Wednesday, December 12, 2007

Arguments II - Belief

Today I would like to focus on another typical attack on evolution and that is the word "Belief". The attack somehow tries to turn belief in science into an analogy of a religious belief. This one is a lot of fun to mess around with.

Like when we discussed Theory, let's start with the definition from Webster:

  1. a state or habit of mind in which trust or confidence is placed in some person or thing
  2. something believed; especially : a tenet or body of tenets held by a group
  3. conviction of the truth of some statement or the reality of some being or phenomenon especially when based on examination of evidence
synonyms belief, faith, credence, credit mean assent to the truth of something offered for acceptance. Belief may or may not imply certitude in the believer i.e.: my belief that I had caught all the errors. Faith almost always implies certitude even where there is no evidence or proof i.e.: an unshakable faith in God. Credence suggests intellectual assent without implying anything about grounds for assent i.e.: a theory now given credence by scientists. Credit may imply assent on grounds other than direct proof i.e.: gave full credit to the statement of a reputable witness.
Now in the Little Book of Prophecy and Truth the author characterizes a religion as: A set of beliefs concerning the cause, nature and purpose of the universe. He then goes on to state: "Evolution cannot be proven and as defined practically and literally, it is a belief, not a science, and certainly not fact. It’s a belief. Anyone can believe anything they want, but that doesn’t make it true."

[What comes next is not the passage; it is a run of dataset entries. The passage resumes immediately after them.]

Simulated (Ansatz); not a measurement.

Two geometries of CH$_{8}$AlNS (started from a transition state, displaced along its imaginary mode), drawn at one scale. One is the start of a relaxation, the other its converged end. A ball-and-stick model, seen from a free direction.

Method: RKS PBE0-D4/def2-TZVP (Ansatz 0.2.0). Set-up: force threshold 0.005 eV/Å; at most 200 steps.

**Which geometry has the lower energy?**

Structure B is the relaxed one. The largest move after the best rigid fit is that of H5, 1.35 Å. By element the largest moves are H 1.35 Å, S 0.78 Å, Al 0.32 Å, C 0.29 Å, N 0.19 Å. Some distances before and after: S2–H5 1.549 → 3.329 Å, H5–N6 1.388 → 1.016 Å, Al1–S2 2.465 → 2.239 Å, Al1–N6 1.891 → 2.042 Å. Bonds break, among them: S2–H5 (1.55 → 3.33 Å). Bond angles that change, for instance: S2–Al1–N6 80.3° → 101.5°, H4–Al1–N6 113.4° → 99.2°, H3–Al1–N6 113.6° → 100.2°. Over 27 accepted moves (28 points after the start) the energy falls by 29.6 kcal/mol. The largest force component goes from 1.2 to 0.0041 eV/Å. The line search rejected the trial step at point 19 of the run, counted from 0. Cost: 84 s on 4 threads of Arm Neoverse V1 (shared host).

He's half right -- anyone can believe anything they want. In fact he uses the term to again attack all of science: "People used to believe that a big rock would fall faster than a small rock. Today we know that they fall at the same speed."

So the bottom line question is belief in science the same as belief in a certain religion? Using the falling rock idea seems to address this to me. People may believe two different sized rocks may fall at different speeds, but does that make it so? Even in Aristotle's time when he taught this, it still didn't actually happen. In order for two different sized items, when released at the same time, to fall at different speeds is if one is acted on by another force. Just believing it didn't make it so. Since it wasn't so, people learned better over time. This is called Science. The difference is Science works whether you believe in it or not. My car starts not because I believe it will but because science has predicts that the right materials brought together in the right way will cause a car to start. Remove one of these materials, be it gasoline vapor, oxygen, or a spark, and the car will become a frustrating paperweight.

Back to the definitions. When someone says they believe in science, or even in a particular scientific theory, they are using the 3rd definition. They believe something to be true based on the evidence. I believe in Thermodynamics because my car starts. I believe in materials science because my house doesn't fall down around my ears. But when I say I believe in God, I am using the second definition. This belief requires no evidence, it's part of what makes me Me!

So when attacks are made against Evolution in an effort to make people think it's just another form of religion, the attackers are doing themselves a disservice. I 'believe' that they are actually weakening the moral fiber of our world by casting as much doubt on my belief system as they are trying to cast on science. They are using another lawyer's misleading word technique to take a position to make you believe something that isn't true.

The only time I have prayed for my car to start was in the dead of Winter after it had been sitting in the airport parking lot for 3 weeks in sub-zero temperatures and I knew the battery was 7 years old. Maybe God helped me out that day, but whether he did it through science and all the right conditions were met or maybe he did it by direct intervention, I'll never know, but I believe in both using two different definitions of the word!